When Containers Go Rogue

Log Jam

Log Jam (Photo credit: heathzib)

Have you ever been so overwhelmed by the number of things on your to-do list, that you became immobilized? This has happened to me more times than I care to admit.It’s like a log jam. Everything nicely contained with no where to go. Everything comes to a standstill; frustration sets in.

Three days ago, it happened again. I had a massive to-do list and a block of time. It could have been an easy thing to do: by any method, just choose a couple of things to start on and get moving. Even without a lot of prioritizing, the potential was there. Except for one thing. The folders and materials I needed were not organized. Some things were in my bag. A couple piles of papers were near my desk. Other files were on my sewing table. A few things were on the kitchen table. No matter where I looked, I couldn’t get the stuff to work on one project without upsetting the balance of something else I was working on.

Now I’m not crazy enough to think that logs (or files) set out to block the movement of logs (or projects); but it is easy sometimes to forget that reality sometimes. These container malfunctions, if you will, are often the results of mismanaging of some sort. In my case, I can trace this problem to two main causes.

1. It’s part of my personality to be (almost) compulsive about “doing” something all of the time. Not that I don’t enjoy a lot of it. I do, but that’s the stuff of other blog posts. For the moment, just let me say that I get wrapped up in way too many things. I know this, but I haven’t figured out how to stop myself . . . yet.

2. I still struggle with that containerizing versus organizing thing. So while things are contained (and organized in a limited way), the volume of projects and related “stuff” that goes with them sometimes overflows, and it feels like nothing can move. I look around me at my list and the piles of materials that go with the lists, and I want to throw up my hands and run away.

Luckily, I found a solution–using the log jam image, as I have in the past. If I can dismantle even one little part of the log jam (pile jam), things will start to move along better. In Saturday’s case, the kitchen table became the detangling station. I started by taking all the things from the bag that goes back and forth to school with me. I set each set of papers on the table, one pile for each of my projects. After I finished that, I took a pile from next to my desk and sorted those papers in the same way. Before long, I had several stacks of papers on the kitchen table. It offered a temporary solution, I was able to once again start making progress on a number of projects without losing the whole day to disorganization and despair.

The interesting thing about this ongoing problem is that I almost always figure out a way to meet my deadlines and get things done. The bad news is that there is a cyclical element to this process. I organize, plan, and begin to implement, and then I start to let the system slip. Then I have to work through the log-jam again. I need to figure out a  way to keep all of my projects organized so I can move easily between them. Of course, I also need to reduce the number of projects I try to juggle. And while I can’t accomplish everything at once, I think a three-dimensional matrix model might help me think about how to tackle both of these problems eventually. All three elements–time, projects/ideas, and resources–must come together.

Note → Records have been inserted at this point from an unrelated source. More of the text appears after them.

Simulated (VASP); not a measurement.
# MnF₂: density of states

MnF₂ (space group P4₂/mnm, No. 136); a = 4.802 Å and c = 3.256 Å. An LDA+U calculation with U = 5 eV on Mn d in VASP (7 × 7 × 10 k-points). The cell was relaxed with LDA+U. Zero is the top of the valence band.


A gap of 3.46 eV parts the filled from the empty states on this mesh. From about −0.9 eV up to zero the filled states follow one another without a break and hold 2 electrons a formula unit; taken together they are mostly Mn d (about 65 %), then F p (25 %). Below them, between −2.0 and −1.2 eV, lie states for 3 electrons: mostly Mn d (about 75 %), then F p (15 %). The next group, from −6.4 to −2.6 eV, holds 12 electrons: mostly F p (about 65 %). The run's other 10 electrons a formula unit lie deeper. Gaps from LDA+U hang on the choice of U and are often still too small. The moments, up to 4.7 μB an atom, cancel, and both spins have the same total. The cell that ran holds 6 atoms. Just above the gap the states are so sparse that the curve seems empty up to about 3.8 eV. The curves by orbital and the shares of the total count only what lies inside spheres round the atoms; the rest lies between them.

As I pursue the matrix idea, I’ll report back. In the meantime, I’m going to knock off a few items from that to-do list.

5 comments on “When Containers Go Rogue

  1. Simpliflying seems to be what my life has been about since I retired. I get the dilemma…. oveerreaching what I’m able to comfortably do. When I was working, that was the trip all the time… busy, busy, busy, tired, and never feeling done. In the last years of work, it was really overwhelming, as I didn’t have the energy any more. So in the months since I retired, I have had to keep assessing whether or not I had scheduled too much, which led to sorting through all my activities and relationships and letting go what I really didn’t enjoy all that much. Oddly enough, putting each quilting project in a bin didn’t happen until late this year (so your comments on that were timely), but I find that that helps me to put it aside until I’m ready to do it. I feel less burdened. I can still think about it, what colors, what design, how to do parts of it, but I don’t feel that I’m ready to begin until I have a unpressured time in which to do it. It’s a lot slower a process than when I was younger and could juggle more, but it’s commensurate with the energy I have now and the desire to be more peaceful inside myself.

    One thing that has also helped is that I realize that, after I’m gone, what I’ve made will drift away like leaves on a breeze. Oh, there will likely be quilts family and friends want and that’s lovely, but the real point of what I quilt is that I enjoy it. The recommendation that 6s let go of perfection is helping me approach things differently, and together I am approaching what I do in a more carefree manner and also realizing that, if there is something I don’t complete, the world won’t miss it. It’s just a fun way to spend a life.

    • Thanks, Sylvia. I hear what you’re saying about simplification. You will probably be interested in the next few posts coming up, as I plan to talk about managing (and scrutinizing) those to-do’s, as well as a variety of ways to think about time. I have something to share about my own decisions about how to handle quilting in an upcoming post.

      Sorry about the delay in response. I do appreciate your comments, and I’m glad that some of my ideas are helpful to you.